There’s nothing like calling your work friends “hookers” and catching a quick feel in the hallway when no one’s looking. We all know that Foxy is funny and that from time to time we have work conversations that are less than professional. As a matter of fact, I’m surprised that we haven’t been sent to HR and been promptly fired.
Today, Foxy took a different approach. She went into our mail room to pick up her mail and was kind enough to check my box too. [Ha ha! I said “box”.] Anyway, I knew she was up to something when she flashed me her devious whore smile of hers.
Next thing I know she says to me, “Hey, I picked up your mail again.” Then she handed me this…
Really freaking nice, Foxy. Thanks for saying I work in a whorehouse. No, thanks, I totally mean it.
Wait, if you guys are colleagues then I guess she’s a whorehouse worker too.
I am just here to find the silver lining in every insult.
How’d that beer and prophylactic run work out?
She’s the biggest whore of all.
It was a bummer. They didn’t have the beer I wanted so I spent my money on Colt 45. That’s klassy, right? -CS
Came across your blog on humorblogs.com and am looking forward to reading more. Love it.
Welcome and enjoy the shenanigans!-CS
Be proud of who you are !!
Guess it’s better than be a slut
It’s way better than being a slut because I get paid. -CS
I ❤ Foxy.
So do the maintenance men and the cafeteria workers. -CS
Afternoon Hobag!!!!
Be proud of the “whore-standing”. Once 40 comes….then your a hag.
Peace
#2
Thanks, whore! -CS
I always take “hooker” as a compliment.
What else could it possibly be? -CS
Whenever I do that stuff I get fired.
That’s because you do it to your boss. -CS
If you work in an environment where you are more likely to be sexually harassed by a member of the same sex (than the opposite sex), you are more likely to get away with it, and have no worries.

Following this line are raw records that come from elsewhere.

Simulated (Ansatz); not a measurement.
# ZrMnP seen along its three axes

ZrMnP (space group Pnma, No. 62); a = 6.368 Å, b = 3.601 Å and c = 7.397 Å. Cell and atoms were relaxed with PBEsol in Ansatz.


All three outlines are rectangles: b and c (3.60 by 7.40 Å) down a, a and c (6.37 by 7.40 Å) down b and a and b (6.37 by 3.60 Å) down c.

Its what keeps the world in order.
It keeps the peace. It really does. -CS
I say be proud of your whore-iness.
I wear it with pride. -CS
If you’re her whore, is she your pimp?
Hells to the no. I own her ass. -CS
I like Foxy…You must strike back.
I’m totally going to strike while the iron’s hot. -CS
I enjoy how you characterize our inappropriate conversations as a “time to time” thing. Seriously, if we could get through a single day without discussing pet names for our vagines (I call mine my VaZsa Zsa because sometimes it slaps a cop), porn, prostitution, or sexual habits in general – it would be a freaking miracle. We are dirty, dirty beggars – and proud of it.
From the first cup of coffee in the AM till I power off my PC it is whore-fest, baby. No time to time about it.
Come on! Not everyone needs to know that we feel each other up at work, and pass notes back and forth that have “whore” written on them. -CS
What does it say about me that the first thing I noticed about your lovely piece of mail was the word “Tips” in the phrase “Tools, Tips and Toys…” It totally made me think of Just The Tip Tuesdays!
That was totally a hint, wasn’t it? -CS
That Foxy sure is a quick one. Did you give her a cookie?
Gross. Her husband is responsible for giving her her cookies. Not me. We’re not THAT close. -CS
LMAO. Foxy is a real work of art!
I laughed out loud when I saw this picture…now who is 12?